Dedicated to the premise of the animal rights movement -- that
only basic legal rights can make possible humane treatment of the vast
majority of nonhuman animals
-- A 12-Step Program to Recover from Animal Use, Exploitation, and
Destruction summarizes practical ways to move society beyond the animal
welfare systems, that have failed to eliminate the present horrible
exploitation, toward the rights the animals need.
1. Nonhuman animals have the moral rights, which should be
established as basic legal rights, not to be used by human beings, not
to be property, and to live according to their natures. Animals should
never be subjected to human-inflicted suffering or interference.

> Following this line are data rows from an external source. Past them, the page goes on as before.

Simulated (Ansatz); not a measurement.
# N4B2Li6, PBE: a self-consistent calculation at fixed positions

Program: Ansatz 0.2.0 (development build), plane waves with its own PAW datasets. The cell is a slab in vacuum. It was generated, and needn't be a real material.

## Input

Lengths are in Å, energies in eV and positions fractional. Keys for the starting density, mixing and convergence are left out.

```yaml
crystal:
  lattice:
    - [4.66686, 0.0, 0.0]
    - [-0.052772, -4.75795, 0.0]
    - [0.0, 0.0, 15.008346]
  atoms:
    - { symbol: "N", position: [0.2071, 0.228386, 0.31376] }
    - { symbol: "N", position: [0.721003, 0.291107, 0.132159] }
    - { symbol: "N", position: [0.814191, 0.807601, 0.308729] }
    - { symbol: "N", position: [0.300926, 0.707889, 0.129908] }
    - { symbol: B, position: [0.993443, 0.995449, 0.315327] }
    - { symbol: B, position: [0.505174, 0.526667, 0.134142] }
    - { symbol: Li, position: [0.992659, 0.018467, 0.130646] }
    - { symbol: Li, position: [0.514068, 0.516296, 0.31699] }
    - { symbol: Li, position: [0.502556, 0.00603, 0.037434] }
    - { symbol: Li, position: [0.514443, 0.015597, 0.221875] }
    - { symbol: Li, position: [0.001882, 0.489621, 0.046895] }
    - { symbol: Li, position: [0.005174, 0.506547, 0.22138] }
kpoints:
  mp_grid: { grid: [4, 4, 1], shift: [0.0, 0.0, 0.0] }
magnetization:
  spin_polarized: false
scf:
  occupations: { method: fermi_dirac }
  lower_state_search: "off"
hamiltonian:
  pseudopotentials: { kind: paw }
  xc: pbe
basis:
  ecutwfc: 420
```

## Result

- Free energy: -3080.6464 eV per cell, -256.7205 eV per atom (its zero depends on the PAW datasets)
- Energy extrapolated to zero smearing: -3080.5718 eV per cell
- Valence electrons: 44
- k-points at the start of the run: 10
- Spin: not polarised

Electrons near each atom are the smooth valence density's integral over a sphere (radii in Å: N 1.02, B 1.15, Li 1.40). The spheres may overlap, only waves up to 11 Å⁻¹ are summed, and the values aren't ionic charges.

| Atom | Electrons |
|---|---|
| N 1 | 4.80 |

2. Insist on basic legal rights -- not secondary rights without basic ones already in place
-- as the primary goal, with secondary rights and enforcement mechanisms to follow achievement of that goal.
3. Do not confuse "helping animals," "improving conditions" for
exploited animals, or other animal-welfare measures with animal rights
objectives or goals, since animal rights by definition means getting to
where nonhuman animals don't need human help because human beings are
not using or interfering with them.
4. Where animals are known to be suffering due to the failure of the
animal-welfare system to protect them from human beings, demand that
authorities act to remedy the situation and educate about the inherent
inability of the welfare system to protect the animals.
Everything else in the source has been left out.